Rob Price
Gutbrain Records
rob + gutbrain.com = email


2020 August 17 • Monday

Our 635th Soundtrack of the Week is Vic Mizzy's music for Don't Make Waves.

While we haven't seen the movie, we found just its trailer to be hard to sit through. Seriously, halfway through the trailer, we wanted to bail. It's hard to imagine watching this whole movie, even though it has Claudia Cardinale and Sharon Tate in it. (Tony Curtis is not a draw for us.)

But the music is really cool, so it might be worth it for that.

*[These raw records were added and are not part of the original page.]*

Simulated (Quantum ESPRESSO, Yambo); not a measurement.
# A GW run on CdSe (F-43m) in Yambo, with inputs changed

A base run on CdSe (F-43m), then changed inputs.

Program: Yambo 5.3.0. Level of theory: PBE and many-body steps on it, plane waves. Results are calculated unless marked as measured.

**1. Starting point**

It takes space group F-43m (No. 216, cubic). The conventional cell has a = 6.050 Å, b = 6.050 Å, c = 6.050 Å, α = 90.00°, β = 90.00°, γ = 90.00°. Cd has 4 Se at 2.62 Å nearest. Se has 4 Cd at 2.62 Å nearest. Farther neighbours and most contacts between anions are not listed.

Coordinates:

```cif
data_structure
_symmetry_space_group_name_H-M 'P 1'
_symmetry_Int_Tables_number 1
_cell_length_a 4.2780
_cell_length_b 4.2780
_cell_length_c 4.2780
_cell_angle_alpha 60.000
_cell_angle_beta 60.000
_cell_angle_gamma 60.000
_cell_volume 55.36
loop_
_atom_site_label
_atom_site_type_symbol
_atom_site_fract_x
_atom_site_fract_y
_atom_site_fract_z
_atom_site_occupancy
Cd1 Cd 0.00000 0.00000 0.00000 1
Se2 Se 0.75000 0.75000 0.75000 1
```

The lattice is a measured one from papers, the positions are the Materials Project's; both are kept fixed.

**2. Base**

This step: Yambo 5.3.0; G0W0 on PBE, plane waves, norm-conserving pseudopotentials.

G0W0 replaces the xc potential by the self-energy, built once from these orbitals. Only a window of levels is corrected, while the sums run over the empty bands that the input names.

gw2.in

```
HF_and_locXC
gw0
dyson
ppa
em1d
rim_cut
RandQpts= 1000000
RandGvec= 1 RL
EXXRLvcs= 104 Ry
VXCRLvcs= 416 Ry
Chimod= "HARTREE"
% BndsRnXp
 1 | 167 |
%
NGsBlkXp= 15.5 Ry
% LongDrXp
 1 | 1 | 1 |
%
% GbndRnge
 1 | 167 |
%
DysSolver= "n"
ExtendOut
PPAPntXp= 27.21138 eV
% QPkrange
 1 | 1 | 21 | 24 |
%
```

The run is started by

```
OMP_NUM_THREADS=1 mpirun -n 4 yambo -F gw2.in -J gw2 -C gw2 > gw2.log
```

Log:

The record opens with the main title theme, not by Vic Mizzy but composed by Jim McGuinn and Chris Hillman and sung by The Byrds. It sounds like The Byrds but with a slightly harder edge and aggressive bass and drum presence. And maybe I’m projecting but it also sounds like they’re not really into this. It’s a good song but somewhat lacking in energy. It fades out on the electric 12-string guitar solo, which seems like a really bad decision.

Then we got to Mizzy’s score with “Daybreak in Malibu”. Now this has much more positive energy, with a popping rhythm section, great surfy electric guitar sounds and Mancini-ish strings and horns swooping in and out, as well as some subtle use of organ. I bet that this was originally the main title theme but the financial incentive of getting a hit single from a pop band was irresistible.

Sultry saxophone and beautiful tremolo guitar introduce the slow burning organ combo blues of “Malibu”. This sounds like it might be Plas Johnson in places and there are a few different electric guitar sounds, all great.

Peppy, humorous, determined and almost martial-sounding music, or perhaps music for a hunt, set the scene for “Confidence Man” but it segues into very light and buoyant moods perhaps for some comedic bit of business.

“Stradella” is a laid-back Italian folk music-flavored waltz.

“Zip Zip” is something of a call back to “Confidence Man” but with a very different feel, jazz brushes on the drums, very swinging but not fast, great use of electric guitar, particularly whichever one appears to be using some kind of early example of a wah-wah’s pedal, and precise placement of statements by the various instruments.

Side 1 wraps up with “Vox Box”, a classic ‘60s guitar-driven “shake” number. Love the drums on this one and they even throw in a “cha cha cha” a few times!

The second side opens with the “Love Theme From—‘Don’t Make Waves’”, a very Mancini-like lounge number with velvety strings and flutes creating a lush and cushiony atmosphere.

A somewhat similar melody gets a very bright and chirpy treatment in the next cue, “Driverless”, which also features an overdriven electric guitar sound that I don’t think has been heard prior to this. This is a very sprightly cue with a melody that scampers all over the place.

Things then calm down for “Madame Lavinia”, which as a really solidity and weight to it while also being gently swinging. This is another one that features that weird, possibly was, guitar sound, as well as the usual expert deployment of flutes and organ.

After this come reprises of both “Daybreak in Malibu” and “Malibu”, great cues both and I won’t complain about hearing them again but since we have heard them before, wouldn’t the space be better allocated to different cues?

And then we come to the last number, “Girl on a Trampoline”. This is another awesome shake piece with some crazy electric guitar sounds, extremely unusual. It starts really frantic, immediately switches gears to a “Peter Gunn” bass break, then goes into a dreamy, spacey, surf-lounge zone.